Report Shows There Aren’t Enough Teachers Of Color Coming Through Traditional Teacher Pipelines


The U.S. teaching workforce is still very white, according to a new report on diversity in the teaching workforce released Friday from the U.S. Department of Education. In public schools, 82 percent of teachers are white, compared to 51 percent of students.

Diversity among public school teachers increased between the the 1987–88 and 2011–12 school year, as the portion of teachers of color went from 13 percent to 18 percent. But the proportion of black teachers has fallen slightly during that time period. Teacher preparation programs were only a little more diverse: 25 percent of the students enrolled in teacher preparation programs were people of color, compared with 37 percent of people enrolled in a college or university. The proportion of American Indian or Alaska Native teachers dropped from 1 percent to half a percent.

The completion rates for teacher preparation programs were also much lower among people of color. Alternative teacher preparation programs, which allow students to complete work online and provide for more flexibility for people who have full-time jobs, had more students of color.

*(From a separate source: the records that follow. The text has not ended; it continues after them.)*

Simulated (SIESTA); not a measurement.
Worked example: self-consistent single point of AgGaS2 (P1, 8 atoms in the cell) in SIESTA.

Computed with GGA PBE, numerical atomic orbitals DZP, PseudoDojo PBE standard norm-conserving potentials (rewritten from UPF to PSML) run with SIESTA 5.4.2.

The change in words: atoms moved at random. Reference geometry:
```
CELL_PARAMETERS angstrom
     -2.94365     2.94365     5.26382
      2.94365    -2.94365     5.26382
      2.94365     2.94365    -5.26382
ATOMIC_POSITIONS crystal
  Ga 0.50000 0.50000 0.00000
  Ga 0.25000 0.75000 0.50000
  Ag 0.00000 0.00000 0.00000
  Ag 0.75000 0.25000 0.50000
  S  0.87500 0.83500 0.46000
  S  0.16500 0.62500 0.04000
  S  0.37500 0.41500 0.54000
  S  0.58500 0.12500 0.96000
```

Aspiring teachers of color seem to be slightly more likely to pursue their education at a for-profit college. Although 7 percent of all education majors conferred to students in the 2012–2013 academic year came from for-profit colleges, 12 percent of education majors given to students of color came from those institutions. Although for-profit colleges vary in terms of how much they’re respected by employers or the value they provide, many students who go to for-profit colleges find it difficult to find employment or keep employment.


According to the report, there are several important phases that mark teacher candidates’ careers, and at multiple points in the teacher pipeline the proportion of teachers of color falls.

From the very beginning, the fact that there are fewer students of color at four-year colleges in general has an effect on the teacher pipeline. Then, research shows that aspiring teachers of color score lower scores and passing rates on teacher licensure tests. Some teachers of color have pursued lawsuits alleging racial bias in these teaching exams. Last year, a New York judge ruled that a New York Teachers exam was racially biased because it did not properly measure skills relevant to all teachers. One of the issues cited in the exam was its focus on liberal arts.

It’s important for students of color to have teachers of color in order to experience a shared perspective that allows them to stay engaged in school and see themselves reflected in potential mentors. Speaking at a panel at the National Summit on Teacher Diversity about the importance of teacher diversity held on Friday in Washington. D.C., 11th grade student Jorge Escobar Funez said having a teacher of a similar background “inspired me to go into the classroom and ask some questions.” Funez’ connection with his Mexican-American teacher encouraged him to come seek help after school in math, he said.

Students at Friday’s event also said having a principal of color — and particularly a young principal who was out in the classroom rather than being isolated to his office — was important to their education and allowed them to envision a future where they could lead a school. Only 20 percent of public school principals during the 2011–12 school year were people of color, according to the report. Having more principals of color and having more teachers of color may be tied to each other, research from the University of Missouri shows, since black teachers in a school with a black principal say they receive more encouragement, and black teachers with white school leaders said they were paid $500 less on average than white teachers.

Having teachers of color is also important for white students. It can give them an opportunity to be exposed to perspectives that are not Eurocentric, to see competent black teachers that will hopefully prevent them from holding stereotypes, and to prepare themselves for adult life in a country that is becoming increasingly less white, according to an Atlantic story by Melinda Anderson.